Full Reflection Post

Reflections on Navigating Complexity in the Clean Energy Era workshop: Complexities and ethical dilemmas

Eve Warburton

Australian National University

The current geopolitical moment favours a binary, zero-sum logic that papers over complexity. So, now more than ever, I feel it is important to acknowledge and articulate the complexity inherent to green energy transitions around the world. Discussions at our workshop bought this point into sharp relief.  

Public commentary, and some academic work too, increasingly characterises the mining industry in binary terms: extraction is either being done by ‘good’ Western companies, or ‘bad’ Chinese companies. I spend most of my time working in Indonesia, a country where Chinese extractive investments have grown remarkably in recent years. Much commentary describes Indonesia’s nickel industry as ‘dirty’, ‘dangerous’, and an illustration of China’s nefarious efforts to control the world’s strategic materials. But a point we returned to throughout the workshop is how stories on the ground in these new mineral frontiers are far more complex, both empirically and ethically.  

On the one hand, I feel compelled to join what is now a chorus of criticism aimed at under-regulated and destructive mining practices in places like Sulawesi, where Chinese firms dominate. But I feel it’s equally important to challenge the hypocrisy of Western commentary that overlooks long histories of exploitation, violence, and environmental harm in the Global South wrought by Anglo-American mining firms.  

As scholars, we have an increasing responsibility to embrace complexity, to talk about how the past continues to shape the present in extractive zones, and to push back against narratives that over-simplify and render extractive actors as either ‘good’ or ‘bad’ in the service of geostrategic agendas.  
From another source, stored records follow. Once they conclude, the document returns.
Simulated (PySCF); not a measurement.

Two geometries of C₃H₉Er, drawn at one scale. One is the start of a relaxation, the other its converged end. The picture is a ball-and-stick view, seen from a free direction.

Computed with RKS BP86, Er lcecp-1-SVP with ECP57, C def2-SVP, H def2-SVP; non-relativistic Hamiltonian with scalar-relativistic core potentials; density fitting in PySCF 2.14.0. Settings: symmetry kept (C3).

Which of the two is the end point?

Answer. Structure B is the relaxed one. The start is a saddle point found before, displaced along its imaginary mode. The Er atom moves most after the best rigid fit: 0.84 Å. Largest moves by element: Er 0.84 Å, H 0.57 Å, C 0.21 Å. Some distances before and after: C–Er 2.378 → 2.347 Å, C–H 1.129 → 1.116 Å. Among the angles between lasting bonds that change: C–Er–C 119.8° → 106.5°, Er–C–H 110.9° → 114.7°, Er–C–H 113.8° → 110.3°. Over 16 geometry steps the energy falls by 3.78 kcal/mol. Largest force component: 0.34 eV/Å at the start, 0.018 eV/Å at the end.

More generally, the political economies that depend on extractive industries are inherently complex and raise all sorts of ethical dilemmas. As part of my research, I interact with a range of stakeholders involved in the mining industry in Indonesia, including those who generate private income through corrupt business deals, illegal licensing schemes, extortion, and manipulation of less powerful economic actors. This political economy invariably (re)produces deep socio-economic inequalities and environmental harms.  

While such activities cross ethical and legal red lines, this is the complex reality of how extractive economies work in countries where natural resource governance is characterised by weak or informal institutional architectures. The challenge is to, without judgement, observe how and why illicit behaviours become ‘normal’ economic activities in these spaces, viewed by many stakeholders not as transgressions but as legitimate (indeed sometimes the only) ways for local actors to benefit from high-rent industries dominated by national oligarchs or foreign multinationals.  

Advocates for a greener future confront an inescapable dilemma: moving away from fossil fuels means a massive increase in mineral mining. This reality generates a range of ethical complexities.  

The embrace of a mineral-led energy transition is a boon for the global mining industry. Calls for an urgent expansion of mineral mining to meet green demand puts new political pressure on the regulatory architectures designed to prevent social and environmental harm. In turn, those who advocate for a slower, more considered approach to extraction of these minerals are accused of holding back the transition from fossil fuels. This new reality undercuts the work of environmental social movements around the world, whose long-held goals have been to regulate, resist, or oppose extractive projects.  

Our workshop emphasised how the stakes are far higher in the Global South. We know that much of the mining to produce green technologies will take place in resource rich developing countries with weaker regulatory institutions. The risk is that weaning the world off fossil fuel means deepening the inequalities that have long marked mineral supply chains, whereby developing countries dig and ship their mineral ores to the industrialised world to produce higher value goods. These are the ‘green sacrifice zones’ that scholars have identified for years now.  

At the same time, international development and global financial institutions increasingly argue that mineral-rich countries in the Global South are well placed to benefit from the coming boom, suggesting the green transition constitutes a golden economic opportunity rather than a sacrifice. These institutions recommend governments attract and discipline foreign investment to grow value-added industries in the mid and downstream. Such recommendations are a departure from, first, decades of advice to just ‘let the market decide’ how supply chains take shape, and, second, the established wisdom that sectoral diversification and labour-intensive manufacturing are key to escaping the resource curse. Instead, low and middle-income countries are now encouraged to double down on their extractive industries. But emerging evidence from Indonesia suggests this strategy benefits firms and foreign investors much more than local economies and communities. It’s a familiar story in which the burdens and benefits of a minerals boom are distributed unevenly within and across countries.   

In sum, the core dilemma is that climate urgency is lowering extractive standards and, in some places, deepening resource dependency. And so our core question as scholars is whether and how our research can fortify the work of activists, politicians, and bureaucrats that seek a different path to a greener future.